A new Louvre is set to open—in the desert of Abu Dhabi?
Almost a decade ago, the Louvre in Paris announced a massive collaboration between the French government and oil-rich Abu Dhabi to create “the first universal museum in the Arab world.” The agreement states that, for three decades, the Louvre, the Musée d’Orsay and the Palace of Versailles will loan hundreds of pieces of priceless art to the United Arab Emirates for display at a new, French-designed space on Saadiyat Island, a developing tourist entertainment hotspot 500 m off the Abu Dhabi coast. Either fittingly or offensively, depending on your perspective, the museum is named the Louvre Abu Dhabi.
The project has not gone smoothly. Almost immediately, nearly 5,000 museum curators, art historians and archeologists signed a protest letter complaining of everything from poor worker conditions to selling out. “Our museums are not for sale,” declared the online petition, although implying otherwise was the $567 million paid by Abu Dhabi for the use of the Louvre name on Saadiyat Island. Named for the Arabic word for happiness, Saadiyat is a 27-sq.-km playground that includes luxury hotels, golf courses, the New York University Abu Dhabi campus and the Guggenheim Abu Dhabi—which will be 12 times as large as its Manhattan original. Like Saadiyat’s Louvre, the proposed Guggenheim faced a backlash; protesters with the Gulf Labor Artist Coalition (in tandem with Occupy Wall Street) launched a parody website full of scathing critique. The “Plan Your Visit” section, for example, was swapped with “Rethink Your Visit.”

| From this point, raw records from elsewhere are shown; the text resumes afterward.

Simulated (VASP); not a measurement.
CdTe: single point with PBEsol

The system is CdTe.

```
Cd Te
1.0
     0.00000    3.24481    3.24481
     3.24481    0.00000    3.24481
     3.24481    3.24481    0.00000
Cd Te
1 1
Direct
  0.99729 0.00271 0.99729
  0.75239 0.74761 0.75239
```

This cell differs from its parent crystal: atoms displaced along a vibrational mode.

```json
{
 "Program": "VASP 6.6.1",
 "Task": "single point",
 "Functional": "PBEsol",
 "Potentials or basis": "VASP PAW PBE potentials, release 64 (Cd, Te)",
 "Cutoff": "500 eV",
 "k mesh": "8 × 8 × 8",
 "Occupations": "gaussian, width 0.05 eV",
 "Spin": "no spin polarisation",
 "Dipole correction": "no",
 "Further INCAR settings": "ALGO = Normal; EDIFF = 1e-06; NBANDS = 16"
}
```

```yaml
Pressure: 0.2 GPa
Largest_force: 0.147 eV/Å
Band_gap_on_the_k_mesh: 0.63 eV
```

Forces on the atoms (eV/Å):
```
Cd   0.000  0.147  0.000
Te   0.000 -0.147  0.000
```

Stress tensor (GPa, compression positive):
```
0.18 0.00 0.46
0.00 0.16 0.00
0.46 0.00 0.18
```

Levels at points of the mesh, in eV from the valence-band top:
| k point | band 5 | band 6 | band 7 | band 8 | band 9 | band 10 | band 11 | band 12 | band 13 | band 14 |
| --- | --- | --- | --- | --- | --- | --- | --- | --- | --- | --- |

Grassroots protests, however, hardly compared to the much larger financial hurdles that lay ahead. Originally scheduled to open by 2012, construction of the Louvre Abu Dhabi slowed and then completely stopped during the global economic crisis. Moreover, the much-hyped design—a futuristic white roof reminiscent of a flying saucer and designed by French architect Jean Nouvel—proved much more difficult than the relaxing desert stroll that inspired it. The roof, called the “Rain of Light,” features 7,800 pieces of stainless steel and aluminum in eight interlocking layers to provide shade from the blazing sun and allow a breeze off the Persian Gulf. “This museum is really a museum that belongs to the place,” head architect Hala Wardé told CNN, “to its history, geography, culture and climate.”
Who exactly the Louvre Abu Dhabi is catering to has been a topic of much discussion and debate. Rumours circulated that exhibitions with religious iconography or nudity could be rejected or, if they were displayed, could court controversy rather than admiration in the conservative Islamic United Arab Emirates. To address this next problem, program manager Hissa Al Dhaheri began the Talking Art exhibitions—as “a way to get the public involved, interested, keep them up to date,” she told the New York Times—by presenting the first 19 acquisitions. Among them, an abstract composition by Piet Mondrian, Madonna and Child by Bellini, three works by Édouard Manet, a Buddhist sculpture from China and a 14th-century Mamluk holy Quran. Then French president Nicolas Sarkozy and Abu Dhabi Crown Prince Mohammed bin Zayed Al Nahyan attended the flashy event.
Three hundred more pieces were secured in October 2014 and announced with the museum’s new expected launch the following year. But 2015 instead brought an 82-page report from Human Rights Watch (the third of its kind, following a five-day worker strike in 2013). So though the dome was finally done, the launch date moved again to late 2016. Last September, French national Manuel Rabaté was named the new museum director and with him came some good news: the Louvre Abu Dhabi “will welcome visitors in 2017.” Just 10 years and $650 million later—assuming all goes well until then—visitors to Saadiyat Island will finally learn if the Louvre Abu Dhabi was worth the wait.